New online library collection and teaching facility aiming to help create a sustainable future
Taylor & Francis is delighted to introduce its new Sustainable Development Goals Online platform, featuring an online library of over 12,000 articles and chapters – covering some of the world’s biggest ongoing challenges – as well as a selection of materials to help lecturers teach sustainability and enhance students’ satisfaction with their institutions.
This new venture from Taylor & Francis provides a platform in which to engage higher education students, their tutors, and the researchers in their universities, in learning about and addressing the issues set out in the 17 United Nations’ Sustainable Development Goals (SDGs) – including poverty, inequality, climate change, pollution, and conflict.

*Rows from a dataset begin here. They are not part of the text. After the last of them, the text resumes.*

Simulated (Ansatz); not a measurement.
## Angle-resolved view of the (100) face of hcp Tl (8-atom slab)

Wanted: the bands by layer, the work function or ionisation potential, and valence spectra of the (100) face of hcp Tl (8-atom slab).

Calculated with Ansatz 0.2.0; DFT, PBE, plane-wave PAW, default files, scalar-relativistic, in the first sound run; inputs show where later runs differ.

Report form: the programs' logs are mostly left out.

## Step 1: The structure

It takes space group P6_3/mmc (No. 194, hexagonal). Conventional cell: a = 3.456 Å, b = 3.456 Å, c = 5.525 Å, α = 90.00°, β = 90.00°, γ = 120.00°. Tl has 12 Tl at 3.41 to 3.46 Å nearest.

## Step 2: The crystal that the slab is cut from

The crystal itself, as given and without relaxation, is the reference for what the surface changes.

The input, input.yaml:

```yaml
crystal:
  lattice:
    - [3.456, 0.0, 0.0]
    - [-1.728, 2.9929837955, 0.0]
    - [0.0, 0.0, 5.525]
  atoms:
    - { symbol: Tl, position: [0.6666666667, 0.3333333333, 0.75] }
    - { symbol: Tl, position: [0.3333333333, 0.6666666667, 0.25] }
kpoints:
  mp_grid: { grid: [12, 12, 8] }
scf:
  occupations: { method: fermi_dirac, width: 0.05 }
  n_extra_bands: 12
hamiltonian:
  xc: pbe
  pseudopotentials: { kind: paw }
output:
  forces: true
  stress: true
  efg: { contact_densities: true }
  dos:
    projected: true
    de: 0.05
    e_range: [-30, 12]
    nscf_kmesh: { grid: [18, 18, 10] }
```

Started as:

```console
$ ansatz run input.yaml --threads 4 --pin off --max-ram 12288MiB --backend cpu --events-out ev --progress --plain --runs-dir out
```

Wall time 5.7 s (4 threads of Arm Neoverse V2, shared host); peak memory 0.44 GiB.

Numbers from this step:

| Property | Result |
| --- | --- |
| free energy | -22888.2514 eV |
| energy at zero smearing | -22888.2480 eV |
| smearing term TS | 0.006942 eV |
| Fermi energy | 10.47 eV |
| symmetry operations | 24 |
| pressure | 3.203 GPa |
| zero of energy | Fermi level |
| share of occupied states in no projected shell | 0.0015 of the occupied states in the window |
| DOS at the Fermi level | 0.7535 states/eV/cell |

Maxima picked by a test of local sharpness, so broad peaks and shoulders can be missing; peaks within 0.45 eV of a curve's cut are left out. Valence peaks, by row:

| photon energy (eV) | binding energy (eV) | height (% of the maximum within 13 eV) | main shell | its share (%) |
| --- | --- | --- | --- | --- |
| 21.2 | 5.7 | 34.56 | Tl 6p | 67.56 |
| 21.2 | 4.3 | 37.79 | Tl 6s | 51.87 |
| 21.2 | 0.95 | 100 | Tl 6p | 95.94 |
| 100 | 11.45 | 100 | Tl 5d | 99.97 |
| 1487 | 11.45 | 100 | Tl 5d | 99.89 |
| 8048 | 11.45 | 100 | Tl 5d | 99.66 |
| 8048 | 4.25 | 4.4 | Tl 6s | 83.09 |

Developed alongside various UN bodies, SDGO provides an interdisciplinary collection of digital content – including Taylor & Francis’ books and journals across all disciplines, themed around the SDGs –, as well as teaching and learning materials including presentations, videos, case studies, teaching guides, and lesson plans.
The aim of the new platform is to enable students and tutors to deliver the change they want throughout their careers and lives.
According to a global survey of 1,800 recent university graduates, 96% expect to be involved in sustainability in some way during their careers. 70% of respondents also believe that sustainability should be covered by their university course. Those students believe their university should teach them how to apply the principles of sustainability in their careers, equipping them to be effective advocates for the changes that they know needs to happen through their whole lifetime. And they are putting pressure on universities to meet their expectations.
This pressure means that the momentum for sustainable education is building across the world.
Harnessing the energy and brainpower of the student population behind the SDGs, Taylor & Francis is looking to help build the next generation of leaders who have sustainable development hard-wired into their sensibilities with its launch of SDGO.
Welcoming the launch of the platform Annie Callanan, CEO of Taylor & Francis, said: “Both students and funding bodies are setting the bar on sustainable development for universities ever higher. Part of our response at Taylor & Francis is Sustainable Development Goals Online, a platform that will give academics from across disciplines access to the knowledge and materials which will help them provide the teaching their students believe they need to succeed. And it will give their students the ability to provide their best positive contribution to sustainable development.”
The SDGs were launched by the United Nations in 2015, as a 17-point, 15-year, multi-trillion pound call to arms for the world’s nations to fix global problems. Though some notable progress has been made, the SDGs risk being stalled or derailed by populist political agenda issues.
Jonas Haertle – from the United Nations Institute for Training and Research (UNITAR), Switzerland – says that “to achieve the Sustainable Development Goals in the coming years, we need forward-thinking and responsible leadership, underpinned with education and research.”
He adds: “The SDGO collection from Taylor & Francis is a significant contribution to that underpinning. Now more than ever we need to take action to ensure a truly sustainable future for all.”